Love: What does it mean?

Love.

It’s what every religion claims to strive for, aid, and abet. It is almost universally recognized as the highest personal virtue, the ultimate goal. It’s what most religions cite as the reason for their actions.

Love.

For what we see as one word, the Greeks used four: “agape” to refer to perfect and complete love, “phileos” for affection and fondness, “eros” for romantic love, and “stergos” for parental love.

Love.

How quickly we deviate from it in our religions. How quickly it becomes un-important. How quickly “love” can become a matter of control – “I can’t let you do this because I love you,” “I can’t let you do this because I love them.”

The Torah sets down strict laws related to the punishment of unauthorized sexuality, stating that their purpose is ultimately loving – “thus shall you keep evil away from yourselves.”

C.S. Lewis once wrote that it is, in fact, a community’s duty to ensure that its members are in “good internal order,” because “a ship that goes astray can be dangerous to the whole fleet.”

The Qu’ran states that God is loving – but also that He has the right to do anything he wishes to the humans he made. This same mentality seems to be reflected in the Torah and the Bible, where the story of Job tells us that God is still considered virtuous after committing many murders in order to test one man’s faith.

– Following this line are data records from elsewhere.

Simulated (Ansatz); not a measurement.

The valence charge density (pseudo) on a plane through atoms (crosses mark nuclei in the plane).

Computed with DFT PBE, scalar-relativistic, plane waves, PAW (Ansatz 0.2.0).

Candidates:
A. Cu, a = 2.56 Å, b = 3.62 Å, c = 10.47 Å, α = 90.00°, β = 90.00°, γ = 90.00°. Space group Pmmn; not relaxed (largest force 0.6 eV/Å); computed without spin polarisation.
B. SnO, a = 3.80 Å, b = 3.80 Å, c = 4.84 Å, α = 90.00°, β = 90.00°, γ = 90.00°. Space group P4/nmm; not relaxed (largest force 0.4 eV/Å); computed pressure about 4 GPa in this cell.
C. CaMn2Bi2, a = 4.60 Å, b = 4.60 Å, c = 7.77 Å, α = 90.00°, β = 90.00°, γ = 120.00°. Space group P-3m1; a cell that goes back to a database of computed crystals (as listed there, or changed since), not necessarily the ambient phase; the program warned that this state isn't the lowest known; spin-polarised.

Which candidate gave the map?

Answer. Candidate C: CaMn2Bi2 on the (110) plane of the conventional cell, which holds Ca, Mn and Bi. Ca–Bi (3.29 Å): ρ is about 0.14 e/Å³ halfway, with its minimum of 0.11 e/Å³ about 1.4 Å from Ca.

Every culture, every religion, has its laws for a reason. In many cultures, religions were once tribal, and so religious differences were an extremely serious matter: if you followed a different tribe’s god, there was a real likelihood that you would be motivated to sabotage the well-being of your own tribe.

Even more recently, religions were used for political power. The entire reason for the persecution of Christianity in the Roman empire was that Christianity represented a threat to the divinity of the Roman emperor, which was an essential part of the glue holding that sprawling, mostly-religious empire together.

Time was, women and children were property; your tribe lived or died on the backs of your warriors, and women were how you made warriors.  You lived or died on the resources of your land, and inheritance and war were the two ways you acquired land. From this stems the gender heirarchy and obsession with sexual purity found in the Abrahamic faiths.

Similar trends can be found in cultures around the world; the Vikings’ intricate fealty system served their own purposes, and is reflected in their mythology; the Roman’s taboos (or lack thereof) reflect, among other things, their geographic surroundings and technological limitations.

So how are we to interpret what is “loving” in a world with thousands of conflicting prescriptions for what that means?

I would propose an evidence-based approach: can you demonstrate evidence of harm occurring in the modern world when your taboo is not followed?

But, of course, in practice, love comes down to an internal mental state; a personal practice.

But perhaps we should be clear on what can and cannot be justified by “love” from an empirical standpoint.